Jean Gachot, the major business developer in the career of Systran, has died.
Jean Gachot, who acquired Systran and widely developed their machine translation system, passed away on February 17 at the age of 96, missing the company’s 50th anniversary by just one year.
The remarkable history of Systran can be attributed to a large extent to Mr. Gachot, who developed a passion for machine translation in the 80s of the last century. At this time he met Peter Toma, the legendary inventor of one of the first tested and demonstrated commercial MT engines, and, in 1985, struck a deal that would completely transform his life.
Systran, which was also used under a separate agreement by the European Commission by this time for a few language pairs, became a subsidiary of Gachot, a French manufacturer of industrial valves, and received considerable funding to develop more language pairs. Jean Gachot’s visionary aim was to make MT accessible to everyone in the world as a telecommunications dialog tool supported by a satellite network.
Among other firsts in this ambitious program, in 1990, Jean convinced France Telecom to offer Systran MT on the Minitel network in France, a national Internet-type network 'avant la lettre', and an early predecessor of the now-common MT buttons we find everywhere on the Internet these days. In fact for a short period of time anyone in any country could access this service via telecom link from a PC (Minitel acted as a modem), paying $1.20 for a page of translation!
Jean passed his passion for Systran on to his son Denis Gachot in the US office and son-in-law Dimitris Sabatakakis, who managed the company in Europe for several decades, surviving the many technological and financial storms that struck the MT market over the years.

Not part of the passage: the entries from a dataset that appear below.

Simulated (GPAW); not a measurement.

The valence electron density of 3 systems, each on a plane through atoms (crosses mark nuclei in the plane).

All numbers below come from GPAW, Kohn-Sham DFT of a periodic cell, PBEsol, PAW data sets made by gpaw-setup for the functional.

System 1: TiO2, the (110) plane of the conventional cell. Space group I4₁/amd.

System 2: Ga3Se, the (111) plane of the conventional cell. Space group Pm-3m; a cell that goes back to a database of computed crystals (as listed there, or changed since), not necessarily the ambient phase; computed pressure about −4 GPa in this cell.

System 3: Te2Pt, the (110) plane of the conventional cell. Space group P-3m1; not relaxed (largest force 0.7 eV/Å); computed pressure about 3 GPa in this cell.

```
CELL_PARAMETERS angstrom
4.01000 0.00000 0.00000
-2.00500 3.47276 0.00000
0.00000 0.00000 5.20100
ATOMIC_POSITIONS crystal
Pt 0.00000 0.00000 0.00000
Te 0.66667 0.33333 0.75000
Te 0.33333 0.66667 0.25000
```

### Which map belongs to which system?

We would like to remember Jean Gachot as one of the founding fathers of commercial machine translation “for the people”, taking the technology out of the lab and trying to respond to the evident need for technology solutions in a multilingual world. This passion for development is still intact at the company (which has since partially been ceded by the Gachot family): Systran in France has just reinvented themselves again with their Pure Neural Machine Translation offering and OpenNMT support site for developers.